2 October 2019
Every IT team has their own set of goals and ideas about how they’re going to accomplish them. The difference between reaching them and exceeding them, however, may come down to the management style of the person leading the team.
Indeed, the choice of management style is an important one. Projects, teams, tasks and businesses all need different management styles. Without the ability to adapt to the IT needs of the organisation, it’s tough to make progress in the right areas, which can hurt both the team and the business in the long run. The wrong style results in a loss in engagement, lower productivity, poorer quality of work and a drop in profitability.
To illustrate the importance of choosing a management style that fits, we’ll run through some of the more well-known and effective examples, defining their characteristics, advantages and disadvantages. We’ve also included a quiz to help guide you towards the style that’s right for you.
Also referred to as the autocratic or directive management style, authoritarians manage through clear direction and control, asserting strong authority, absolute decision-making power and unquestioning obedience from those beneath them.

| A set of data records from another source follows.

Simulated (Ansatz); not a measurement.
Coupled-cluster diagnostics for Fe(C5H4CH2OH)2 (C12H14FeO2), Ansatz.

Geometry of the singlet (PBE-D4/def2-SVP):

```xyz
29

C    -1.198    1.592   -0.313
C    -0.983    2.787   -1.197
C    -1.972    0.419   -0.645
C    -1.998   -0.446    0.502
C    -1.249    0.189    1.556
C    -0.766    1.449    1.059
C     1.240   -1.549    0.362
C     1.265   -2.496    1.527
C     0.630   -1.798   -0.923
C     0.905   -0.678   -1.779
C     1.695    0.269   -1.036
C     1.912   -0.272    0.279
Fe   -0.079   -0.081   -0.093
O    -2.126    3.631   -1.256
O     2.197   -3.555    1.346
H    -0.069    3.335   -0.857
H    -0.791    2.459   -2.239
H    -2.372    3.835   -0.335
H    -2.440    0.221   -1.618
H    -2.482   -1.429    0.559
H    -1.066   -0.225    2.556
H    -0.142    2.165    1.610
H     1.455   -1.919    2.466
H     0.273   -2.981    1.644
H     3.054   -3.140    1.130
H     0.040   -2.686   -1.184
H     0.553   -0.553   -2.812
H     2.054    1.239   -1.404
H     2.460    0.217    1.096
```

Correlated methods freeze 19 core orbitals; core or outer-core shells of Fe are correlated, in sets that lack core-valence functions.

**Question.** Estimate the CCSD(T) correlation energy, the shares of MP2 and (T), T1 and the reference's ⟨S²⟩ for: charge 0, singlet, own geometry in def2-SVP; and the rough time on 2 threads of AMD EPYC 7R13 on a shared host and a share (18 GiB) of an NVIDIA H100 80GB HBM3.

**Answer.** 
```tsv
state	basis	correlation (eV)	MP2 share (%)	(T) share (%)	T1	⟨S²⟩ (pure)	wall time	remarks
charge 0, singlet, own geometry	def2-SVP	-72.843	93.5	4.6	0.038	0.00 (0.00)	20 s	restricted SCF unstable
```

As such, teams governed by authoritarian management have clearly defined roles, strict hierarchies and reporting structures. Employees know their responsibilities and don’t have to question the roles of others. As such, authoritarian managers need to stay abreast of their team’s work and make decisions without the input of others.
Despite its over-bearing name and nature, an authoritarian management style can positively affect employee performance when carried out properly. Most effective in workplaces with a more traditional culture and power dynamic where clear directions and standards are required, it also works well with new or inexperienced employees who need guidance and instruction.
Perhaps unsurprisingly, if the authoritarian style is too doggedly pursued, it can create a negative environment, leading to micromanagement and the under-development of employees.
Leaders who oversee their team in a way that speaks to the overall vision of the company are drawn to the visionary management style. Inspirational and charismatic, they lead with the team’s best interests in mind.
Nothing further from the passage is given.